By using the same reference area and length methodology between ships, a fair comparison can be made even if they are widely different sizes. For this study, the reference aera of a ship was taken as the projected frontal area. For pitching moment, the reference length (chord) was taken as the length of the ship. For rolling and yawing moment, the reference length (span) was taken as the width of the ship. As example is shown below. While forces can be measured anywhere along a given axis and remain constant, moments depend on the reference point around which they are taken. Since in flight all forces and moments act on the vehicle’s center of gravity (CG), it was decided to select that point as the moment reference center. The true CG of the ships had not been provided, but it was approximated using engineering judgement. For spacecraft, it is critical to center the lines of thrust around the center of gravity. This ensures that when the attitude control thrusters fire, they properly and fairly rotate the vehicle without producing adverse moments or translation. It is known the thrusters on these ships can operate at different thrusts, but it has been assumed that the CG would be centered between them in the event they all fired at maximum thrust. Under this assumption, the lateral CG must be located along the centerline of the ship, the longitudinal CG must be at the center of the forwardmost and aftmost attitude control thruster, and the vertical CG must be along the line of thrust of the main engine. All moments were taken about this approximated CG point.
As previously shown, an axis system is defined at the approximated CG and is oriented such that its X-axis points forward out the front of the ship, the Y-axis points out the right side, and the Z-axis points down. With respect to this axis system, flight angles are defined to analyze pitch, yaw, and roll motion. In the simplest sense, the angle of attack (alpha) is the angle with respect to the pitch plane, the angle of sideslip (beta) is the angle with respect to the yaw plane, and the aerodynamic roll angle (phi) is the angle with respect to the roll plane. These angles are shown below.

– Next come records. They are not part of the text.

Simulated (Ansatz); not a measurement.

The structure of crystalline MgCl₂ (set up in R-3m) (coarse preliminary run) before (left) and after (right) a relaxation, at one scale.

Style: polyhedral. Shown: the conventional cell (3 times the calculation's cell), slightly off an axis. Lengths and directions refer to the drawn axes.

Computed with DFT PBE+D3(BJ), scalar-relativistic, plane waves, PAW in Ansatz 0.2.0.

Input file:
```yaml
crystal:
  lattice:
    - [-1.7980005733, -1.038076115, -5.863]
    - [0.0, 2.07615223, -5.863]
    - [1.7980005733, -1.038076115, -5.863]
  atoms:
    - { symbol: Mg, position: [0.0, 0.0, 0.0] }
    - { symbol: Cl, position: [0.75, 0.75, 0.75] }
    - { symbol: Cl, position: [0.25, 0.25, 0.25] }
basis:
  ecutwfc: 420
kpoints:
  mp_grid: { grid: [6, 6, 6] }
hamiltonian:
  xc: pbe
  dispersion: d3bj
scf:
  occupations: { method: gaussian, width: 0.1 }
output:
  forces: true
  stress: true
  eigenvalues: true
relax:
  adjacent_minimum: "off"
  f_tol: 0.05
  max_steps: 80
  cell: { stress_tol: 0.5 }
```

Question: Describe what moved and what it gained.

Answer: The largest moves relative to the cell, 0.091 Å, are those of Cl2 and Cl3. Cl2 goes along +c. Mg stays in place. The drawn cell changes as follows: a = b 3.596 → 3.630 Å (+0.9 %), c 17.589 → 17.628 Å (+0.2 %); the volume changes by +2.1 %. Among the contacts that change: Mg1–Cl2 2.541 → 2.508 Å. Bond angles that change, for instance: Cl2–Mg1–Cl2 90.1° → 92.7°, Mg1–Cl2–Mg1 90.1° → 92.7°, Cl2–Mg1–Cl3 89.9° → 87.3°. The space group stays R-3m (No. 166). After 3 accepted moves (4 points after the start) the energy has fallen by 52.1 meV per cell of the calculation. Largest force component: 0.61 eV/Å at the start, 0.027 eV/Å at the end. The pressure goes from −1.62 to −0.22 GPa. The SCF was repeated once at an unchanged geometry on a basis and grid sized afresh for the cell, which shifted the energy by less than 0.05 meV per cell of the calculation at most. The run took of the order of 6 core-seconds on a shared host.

The loads were collected in the body axis aligned to the shown axis system. From these body loads, the wind axis loads can be derived. While the body loads are critical for finding the aerodynamic loading with respect to the airframe, the wind axis provides the aerodynamic parameters of lift and drag. Lift is the force perpendicular to the flow direction and is the force that counteracts the weight, keeping the ship aloft. If balanced the altitude remains constant. Drag is the force parallel to the flow that is pulling the vehicle back and counteracts the thrust of the engines. If balanced the velocity remains constant. The ratio of these two, the lift to drag ratio, can be considered a measure of aerodynamic efficiency, i.e., how good the vehicle is at lifting itself compared to how hard the gas is pushing back against it. Using the body axis loads and angles defined above, the wind axis lift and drag is defined below. Note these are the nondimensional parameters and that lift and drag are forces.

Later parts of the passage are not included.